Malcolm Turnbull isn’t noticeably lacking in self-esteem. He seemed to handle the call and then welcomed the outpouring of support from America’s establishment that followed it . Others of our political elite have described President Trump as ‘barking mad’, ‘terrifying’ and a ‘dropkick’. (The CIA is presumably working on a suitable translation of that last epithet for the President: ‘It’s a sporting analogy, Sir, implying good physical coordination.’) Let’s not shirtfront Trump on the USS Intrepid with that one. While the Americans are sufficiently self-assured not to be bothered by small-scale slings and arrows, this all points to a reality of Australian international life: that the one country we can safely, endlessly and joyously insult without fear of retaliation is the United States. But look at the reaction when the hard words get flung in our direction. Faced with a snappy response from a new President who has just been handed an unpalatable request, our elites are strapping on their top hats and spats to defend the honour of Ruritania.
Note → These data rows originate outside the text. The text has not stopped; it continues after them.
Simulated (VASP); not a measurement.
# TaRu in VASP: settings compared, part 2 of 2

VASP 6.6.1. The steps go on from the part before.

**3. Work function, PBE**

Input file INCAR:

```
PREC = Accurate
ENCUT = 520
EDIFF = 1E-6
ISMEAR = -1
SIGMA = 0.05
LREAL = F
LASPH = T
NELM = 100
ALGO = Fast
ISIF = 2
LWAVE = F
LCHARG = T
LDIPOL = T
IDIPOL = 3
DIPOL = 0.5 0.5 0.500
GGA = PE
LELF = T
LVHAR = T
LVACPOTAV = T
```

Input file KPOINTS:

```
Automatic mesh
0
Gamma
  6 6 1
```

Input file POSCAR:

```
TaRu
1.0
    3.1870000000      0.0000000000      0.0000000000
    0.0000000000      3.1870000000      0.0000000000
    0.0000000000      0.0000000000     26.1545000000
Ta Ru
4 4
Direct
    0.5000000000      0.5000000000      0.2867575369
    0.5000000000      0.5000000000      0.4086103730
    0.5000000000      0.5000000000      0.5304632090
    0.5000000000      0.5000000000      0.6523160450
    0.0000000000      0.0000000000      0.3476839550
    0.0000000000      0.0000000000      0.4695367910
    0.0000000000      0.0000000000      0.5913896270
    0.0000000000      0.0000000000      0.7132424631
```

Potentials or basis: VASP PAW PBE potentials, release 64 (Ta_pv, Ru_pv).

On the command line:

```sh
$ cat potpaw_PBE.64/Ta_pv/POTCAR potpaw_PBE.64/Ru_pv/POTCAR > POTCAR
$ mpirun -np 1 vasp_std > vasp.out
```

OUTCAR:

Turnbull and Trump are both pretty smart cookies. Barring the remote possibility of an unscripted disaster, the meeting on the Intrepid will provide a basis for two savvy leaders to confirm the alliance relationship is a good thing, a beautiful thing no less, with a GREAT future. And full marks to the unknown Australian official who selected the gift for Mr Trump. A happy Turnbull told SBS: ‘We have a beautiful timber gift, it’s made of jarrah and silver ash, by an Australian craftsman from Bungendore and it’s designed to hold golf balls.’ You bet it is, Prime Minister!
Meantime our own Greek chorus of alliance belittlers should perhaps tone down their wailing over the passing of the alliance relationship. There’s no doubt that a number of ‘Australian leaders of stature’ (as John McCarthy calls them) have identified the Trump ascendancy as the right moment to start back-peddling furiously on cooperation with the US. Listening to them, it seems the only time Australia wasn’t kowtowing to the Americans was during the all-too-brief moments when the same leaders-of-stature were steering the ship. It didn’t seem that way at the time.
It’s time, though, for our current and prospective political leaders to start paying attention to some of the Greek chorus. The more their claims are ignored, the less it looks like the current establishment is prepared to set out the case for the contemporary US alliance.
The argument for the alliance should be a vital component of DFAT’s forthcoming White Paper. The Prime Minister might also consider making a parliamentary statement after the budget about the Australia–US relationship. That was the old-fashioned, pre-Twitter, way governments used to tell Australians about what was really important.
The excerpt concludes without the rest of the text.